Kerry: Even a Republican president won’t undo Iran nuclear deal

The Republican Senate letter is “absolutely incorrect” on the law, the secretary of state told a Senate panel Wednesday

US Secretary of State John Kerry testifies before the Senate Foreign Relations Committee in Washington, DC, March 11, 2015 (Jim Watson/AFP Photo)
US Secretary of State John Kerry testifies before the Senate Foreign Relations Committee in Washington, DC, March 11, 2015 (Jim Watson/AFP Photo)

Secretary of State John Kerry bluntly told Republicans on Wednesday that they are kidding themselves if they think a GOP president could stroll into the White House in January 2017, pick up a pen, and nullify a nuclear agreement with Iran.

“It’s not going to happen,” Kerry told lawmakers during a frequently contentious Senate Foreign Relations Committee hearing focused on the war against the so-called Islamic State.

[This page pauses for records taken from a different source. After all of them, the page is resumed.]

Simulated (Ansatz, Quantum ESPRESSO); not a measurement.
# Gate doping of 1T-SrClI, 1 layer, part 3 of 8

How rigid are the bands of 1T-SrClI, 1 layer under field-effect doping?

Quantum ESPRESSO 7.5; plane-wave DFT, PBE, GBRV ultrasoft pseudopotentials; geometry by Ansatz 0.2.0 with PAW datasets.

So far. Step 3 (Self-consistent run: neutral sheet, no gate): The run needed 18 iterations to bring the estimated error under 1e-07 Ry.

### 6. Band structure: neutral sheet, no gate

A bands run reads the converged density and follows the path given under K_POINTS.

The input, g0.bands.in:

The top U.S. diplomat’s dismissive comments came as the United States, with its partners Britain, France, Germany, Russia and China, faces an end-of-March deadline for reaching a framework deal aimed at ensuring that Iran does not develop a nuclear weapon. Tehran admits to extensive nuclear facilities, but claims that it will use nuclear power only for civilian purposes, like generating electricity. Washington and its allies doubt this, noting that the Islamic Republic of Iran has tried to keep large parts of its atomic infrastructure secret.

Kerry acknowledged that a future president could “come in with a different attitude” about the pending deal, but implied that the international consensus would make rolling it back prohibitively difficult.

“I’d like to see the next president, if all of those countries have said, ‘This is good and it’s working,’ turn around and just nullify it on behalf of the United States,” he told the committee.

The issue was raised in an open letter drafted by Sen. Tom Cotton, R-Ark., and signed by 46 fellow Senate Republicans, warning Iran’s leaders that a deal with Obama may not survive past his presidency unless Congress approves the deal. Lawmakers, or Obama’s successor, could modify the arrangement after he leaves office, the letter cautioned. Many Republicans considered likely to run for the White House in 2016 have either signed on to or expressed support in principle for Cotton’s effort.

Obama and congressional Democrats, as well as some well-known Republican foreign policy hands, have denounced the message as undermining the president’s constitutional authority to conduct foreign policy. Republicans in turn have pointed to past instances of Democrats undertaking foreign policy overtures that undermined the executive branch.

“My reaction to the letter was utter disbelief,” Kerry told the committee on Wednesday, adding that if he had been asked to sign on to a similar letter when he was in the Senate, “I guarantee you no matter what the issue and no matter who was president, I would have certainly rejected it.”

Sen. Tom Cotton, R-Ark. arrives to pose for photographers in his office on Capitol Hill in Washington, Wednesday, March 11, 2015. The rookie Republican senator leading the effort to torpedo an agreement with Iran is an Army veteran with a Harvard law degree who has a full record of tough rhetoric against President Barack Obama's foreign policy. (Carolyn Kaster/AP Photo)

Kerry said claims that Congress must approve the agreement are “absolutely incorrect,” and that the letter’s assertion that lawmakers could alter the deal is also mistaken.

“It’s incorrect when it says that Congress could actually modify the terms of the agreement at any time. That’s flat wrong,” he said. “They don’t have the right to modify an agreement reached executive to executive between the leaders of countries.”

In fact, Congress could try to undermine any such agreement by cutting off necessary funding, or passing legislation that conflicts with the agreement. But to do so, it would need a veto-proof majority — and be willing to roll back an agreement that is expected to include intrusive monitoring and inspections of Iran’s suspect nuclear program.

Kerry tried to cool some of the rhetoric in the debate surrounding the letter. The New York Daily News on Tuesday branded the 47 signatories “traitors.”

“No one is questioning anybody’s right to dissent. Any senator can go to the floor any day and raise any of the questions that were raised” in the letter, he said.

But “this risks undermining the confidence” that foreign governments have in the United States and existing agreements, Kerry said.

And telling the world that the only binding deal is one negotiated with Congress, he added, is “both untrue and profoundly a bad suggestion to make.”